Here are the questions and answers:


Do you hold your figures while painting, or do you put them in a clamp or something?

I prefer holding the figure. I rarely use temporary mounting on any figures smaller than 90mm. I try to save steps when painting "wargame" figures, which usually means dozens, if not hundreds, of figures. Anything to speed up the process, so I prefer not to mount them. I have never used any clamps.

soldier playing accordion

How much Slow Dry do you recommend using? How do you mix it in? Do you use a palette?

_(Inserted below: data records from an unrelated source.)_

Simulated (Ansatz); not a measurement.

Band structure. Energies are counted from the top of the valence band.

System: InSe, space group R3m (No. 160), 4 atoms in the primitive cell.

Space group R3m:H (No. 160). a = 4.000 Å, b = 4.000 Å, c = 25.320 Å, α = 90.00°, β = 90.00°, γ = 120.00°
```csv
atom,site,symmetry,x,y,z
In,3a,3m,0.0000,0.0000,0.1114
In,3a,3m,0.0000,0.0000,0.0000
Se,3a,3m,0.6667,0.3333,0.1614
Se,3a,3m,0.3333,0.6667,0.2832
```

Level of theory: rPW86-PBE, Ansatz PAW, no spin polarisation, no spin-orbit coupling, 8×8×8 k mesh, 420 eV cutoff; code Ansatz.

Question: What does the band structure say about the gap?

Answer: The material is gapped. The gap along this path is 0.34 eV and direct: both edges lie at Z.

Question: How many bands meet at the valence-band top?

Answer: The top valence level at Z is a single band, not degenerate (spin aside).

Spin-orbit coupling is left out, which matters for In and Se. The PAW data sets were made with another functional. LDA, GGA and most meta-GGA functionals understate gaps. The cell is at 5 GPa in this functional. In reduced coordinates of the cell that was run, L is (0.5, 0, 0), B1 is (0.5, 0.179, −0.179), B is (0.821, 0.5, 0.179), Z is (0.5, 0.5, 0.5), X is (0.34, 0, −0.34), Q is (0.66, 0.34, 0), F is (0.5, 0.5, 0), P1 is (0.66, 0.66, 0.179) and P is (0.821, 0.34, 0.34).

I use a palette (a small plastic plate/dish). I have started using a wet palette as it keeps the acrylic paint wet for days. This is designed for acrylic paints to keep them from drying out. It resembles a tupperware containter, usually rectangular with a lid. There is a sponge-type material that you wet and place in the bottom of the container. Then there is a special paper that is used as the palette, soaked with water, and placed on top of the sponge. The palette will keep the paint plyable for weeks!!! Fairly inexpensive at about $5 USD-$10 USD at any arts store.

In regards to the Slow Dry, I put a few drops on the palette and dip the end of the brush I am currently using before dipping the brush in the paint. I mix this on the palette (paint and a little Slow Dry). This process is repeated as often as I think the paint needs to be Slow Dried. It comes down to personal preference and a little practice.

chicken-stealing soldier

Do you have any problems with coverage when using the "Old Lady" paints?

I have found that - over black primer - yellows, some reds and some browns do not cover well. Not too much of a problem if you view the "poor" coverage as extra shadow. One way of getting the paint to cover better is to apply the color in short strokes using very light pressure on the bristles. In other words, try just using the tip of the brush.

the surrendering figure

How do you apply the second layer of flesh paint?

All layers are applied with the same methodology:

  • Use the black primer as "outlining" and work out from that "outlining";
  • next layer the same way, but leaving the first layer as a second "outline"; e.g. do not entirely obscure the first layer.

Do you drybrush?

I use drybrushing on hair and some armor.

What size brush do you use?

Brush size varies from a 10/0 to a 000.

soldier with fur cap

How do you know where to put the paint, and what not to cover?

Hmmm....how do you get to Carnegie Hall....practice, practice, practice. One thing I have learned - when looking at other's figures, I try to imagine what technique produced a particular result I like. And always ask how people did this or that. Most figure painters will happily discuss their works. And not to "over compare" your work with others. Do not get hung up on particular colors, brushes, brands, etc. It usually comes down to techniques of applying the paint, not the paint itself.

Can you explain the "5 o'clock shadow" process in detail?What colors did you use?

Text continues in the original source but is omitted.